The IRS Doesn’t Think “Reasonable Expectation of Privacy” Applies to Your Emails
Posted Wednesday, April 10,
2013, at 5:59 PM
The IRS Criminal Tax Division doesn't think the Fourth Amendment should apply
to email
Photo by Chris Hondros/Getty Images
Photo by Chris Hondros/Getty Images
With Tax Day less than a week away
in the United States, you probably don’t need another reason to dislike the IRS.
But here’s one anyway: Newly released documents show that in recent years, the agency
has claimed American Internet users “do not have a reasonable expectation of
privacy” when it comes to their emails being snooped on.
The documents, obtained by the ACLU under the Freedom of Information Act and
published today, reveal that in 2009, the Criminal Tax Division at the IRS
claimed in an internal handbook that in general “the Fourth Amendment does not
protect communications held in electronic storage, such as email messages stored
on a server.” This claim may have been rooted in a reading of a controversial
loophole contained in the Electronic Communications Privacy Act, which enables
agencies to obtain email older than 180 days without a search warrant.
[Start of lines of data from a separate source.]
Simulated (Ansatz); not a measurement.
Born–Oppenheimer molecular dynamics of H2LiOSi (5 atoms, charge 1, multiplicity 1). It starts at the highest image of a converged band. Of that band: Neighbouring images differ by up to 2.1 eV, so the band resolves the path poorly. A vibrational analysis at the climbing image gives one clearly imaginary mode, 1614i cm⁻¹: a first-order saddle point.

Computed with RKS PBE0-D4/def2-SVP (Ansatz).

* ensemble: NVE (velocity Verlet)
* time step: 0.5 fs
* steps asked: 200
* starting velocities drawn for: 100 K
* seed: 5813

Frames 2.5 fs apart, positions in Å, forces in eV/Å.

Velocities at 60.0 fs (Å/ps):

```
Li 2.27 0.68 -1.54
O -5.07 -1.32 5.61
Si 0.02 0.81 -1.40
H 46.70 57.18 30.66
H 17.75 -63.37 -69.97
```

In 2010, a significant appeals
court judgment held in United States v. Warshak that email was
protected by the Fourth Amendment, and that government agents should obtain a
probable cause warrant from a court before compelling email providers to hand
over users’ messages—regardless of whether they had been stored on a server for
more than 180 days. This is the highest legal standard, requiring authorities to
show there is “reasonable basis” for believing the search will yield evidence of
a crime.
But despite that ruling, ECPA’s
requirements have been “inconsistent, confusing, and uncertain,” as Richard
Salgado, Google’s legal director of law enforcement and information security, has put it. IRS emails obtained by the ACLU demonstrate this,
as they suggest that that the IRS avoided having to always obtain a warrant by
continuing to exploit the ECPA loophole. The loophole enables authorities to get
their hands on emails older than 180 days with an administrative subpoena—which
requires merely showing that the information sought is “relevant” to an ongoing
investigation. A special counsel for the IRS in one email exchange seems dismissive of the Warshak
ruling, stating that “I have not heard anything related to this opinion. We have
always taken the position that a warrant is necessary when retrieving e-mails
that are less than 180 days old”—implying that emails more
than 180 days old can still be obtained by other, easier means. (It’s possible
that other agencies have adopted a similar position, given the confusion over
ECPA. The ACLU says it has lodged FOIA requests with the FBI and other
components of the Justice Department to find out.)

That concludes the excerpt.